My appreciation of this film has been getting better and better each time I have watched it. The first time I sat to see Bienvenido Mister Marshall was many years ago. I was a child, and I remember that I liked it. But I didn't notice that it wasn't another funny film. Through repeated viewings, I have found more and more details and a solid structure that makes of this film one of the greatest ones I have ever seen. The personality of the Major is amazing. He's a complex person despite his envelope of bewildered, and -I guess- that's why he's the Major. But he's also wonderfully ingenuous, and so are the rest of the people of Villar del Río. That's why you root for the entire cast. And that's why you keep this film in your heart. It reminds you the innocence we lost and lets you by the end with deep melancholy.

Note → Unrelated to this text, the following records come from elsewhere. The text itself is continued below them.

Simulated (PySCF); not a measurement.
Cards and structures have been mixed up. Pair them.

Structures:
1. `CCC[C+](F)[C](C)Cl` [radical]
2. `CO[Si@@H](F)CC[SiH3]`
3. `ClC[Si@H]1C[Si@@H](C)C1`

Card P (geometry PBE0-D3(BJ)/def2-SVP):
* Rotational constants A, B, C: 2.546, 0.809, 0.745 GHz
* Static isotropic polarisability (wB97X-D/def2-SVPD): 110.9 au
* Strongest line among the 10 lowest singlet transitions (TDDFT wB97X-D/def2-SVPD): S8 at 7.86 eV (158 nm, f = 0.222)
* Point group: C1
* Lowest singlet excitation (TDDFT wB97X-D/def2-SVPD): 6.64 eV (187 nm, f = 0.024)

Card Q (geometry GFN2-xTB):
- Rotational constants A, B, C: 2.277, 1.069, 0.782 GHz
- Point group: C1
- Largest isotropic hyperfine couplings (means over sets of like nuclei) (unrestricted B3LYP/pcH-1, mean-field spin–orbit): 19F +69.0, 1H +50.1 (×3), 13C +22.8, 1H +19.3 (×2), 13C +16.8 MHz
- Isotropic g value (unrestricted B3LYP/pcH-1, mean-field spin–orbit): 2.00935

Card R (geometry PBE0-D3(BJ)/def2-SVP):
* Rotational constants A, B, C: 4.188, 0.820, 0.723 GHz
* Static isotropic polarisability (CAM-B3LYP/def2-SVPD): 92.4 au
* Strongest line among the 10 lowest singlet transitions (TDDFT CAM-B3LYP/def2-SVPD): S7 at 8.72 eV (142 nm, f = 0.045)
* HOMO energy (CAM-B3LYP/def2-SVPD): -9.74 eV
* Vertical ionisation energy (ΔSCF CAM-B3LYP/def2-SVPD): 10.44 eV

Technically, this film is almost perfect. Good cast, superb performances, perfect music, and a dialogue that seems to be a 70-minute-long quote, where every single word can be remembered. To mention one of the many good moments of this "long quote", I will remember the one when the general delegate (José Franco) tells the Major (José Isbert) that he has to make a speech from the balcony to the Americans. The Major asks "And what shall I say?", and then the delegate replies that he can speak about several things including the industry. He asks again "What industry?", and the delegate replies "Well, just say anything, they don't speak Spanish so they won't understand". And, finally, the Major states: "Oh, I think I'm getting it..."

If you take a look at the best Spanish films of all time, you'll notice that 3 of the top 5 films are directed by Luis García Berlanga. That's not a coincidence. Berlanga is pure genius.

My rating is 9-10 out of 10.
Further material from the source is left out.